I've avoided W10 like the plague due to having to load non-certified drivers to allow my computers to talk to my 3D Printers. If they've changed the forced driver installs to be de-selectable I'll be very happy.
 
I had a driver issue with my old Win8.1 laptop. The touchpad driver for 8.1 had back/forward gestures. The Win10 driver did not so I would use the MS tool to block the driver update, but it would only ignore the new driver for a month or so. Eventually Asus came out with a Win10 driver that had the back/forward gestures as an option but it wasn't for my specific laptop, so Win10 would try to install the older Win10 driver.
 
I've had a driver fight between Intel and MS on some Core 2 era Win10 systems. Windows Update will install MS' choice, which is a lower version than the one Intel offers. The statement they sort by date before version could explain that, and makes me wonder why they don't use the version before date?
 
I had a driver issue with my old Win8.1 laptop. The touchpad driver for 8.1 had back/forward gestures. The Win10 driver did not so I would use the MS tool to block the driver update, but it would only ignore the new driver for a month or so. Eventually Asus came out with a Win10 driver that had the back/forward gestures as an option but it wasn't for my specific laptop, so Win10 would try to install the older Win10 driver.

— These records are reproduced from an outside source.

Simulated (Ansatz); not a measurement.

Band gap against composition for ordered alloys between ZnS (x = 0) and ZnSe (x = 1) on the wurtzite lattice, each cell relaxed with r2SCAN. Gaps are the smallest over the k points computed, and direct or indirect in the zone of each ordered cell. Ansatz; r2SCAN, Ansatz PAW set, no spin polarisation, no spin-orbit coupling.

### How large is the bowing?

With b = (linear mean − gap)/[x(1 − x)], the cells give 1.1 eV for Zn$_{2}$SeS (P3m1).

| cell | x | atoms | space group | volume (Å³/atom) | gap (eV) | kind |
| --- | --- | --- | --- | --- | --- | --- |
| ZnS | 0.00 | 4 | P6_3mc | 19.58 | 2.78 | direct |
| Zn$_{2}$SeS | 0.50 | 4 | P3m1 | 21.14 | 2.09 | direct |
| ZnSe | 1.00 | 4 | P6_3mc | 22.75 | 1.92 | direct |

I had the EXACT same issue on my wife's Asus K75VJ. They did eventually stop trying to kill the driver that actually worked.
 
Except it doesn't always all work out in the end. That's not even wishful thinking or blind optimism, it's patently untrue and M$ knows it. The Windows 10 driver nonsense has broken thousands of computers, the web is rife with horror stories on the subject. It hasn't been a secret just here at OCF.

This is really bad, because if the Windows driver has a newer timestamp, suddenly all the custom drivers provided by the PC manufacturer get replaced (and if this sounds familiar, it's because this has been a huge issue plaguing consumers with the Windows 10 operating system since it launched in June 2015).

"They desperately want Windows to be as user-friendly as macOS in this area, but the reality is that Windows runs on heterogeneous hardware and in practical terms, it just doesn't work. Right now forcing one particular driver over another is an exercise in pain and uncertainty. You never know if tomorrow you'll wake up to your microphone not working (again) because of an overnight update. It's silly. Just give end users a friendly interface and stop the nightmares."



The story I linked to is more revealing of the problems, even though it contains Microsoft's entertaining view of events.
 
In my customer base Windows 10 has broken components like bluetooth and Wifi adapters on a number of occasions. I can often download and replace the Windows 10 driver with the Windows 7 driver to get things working again but it gets kicked out with the next round of updates.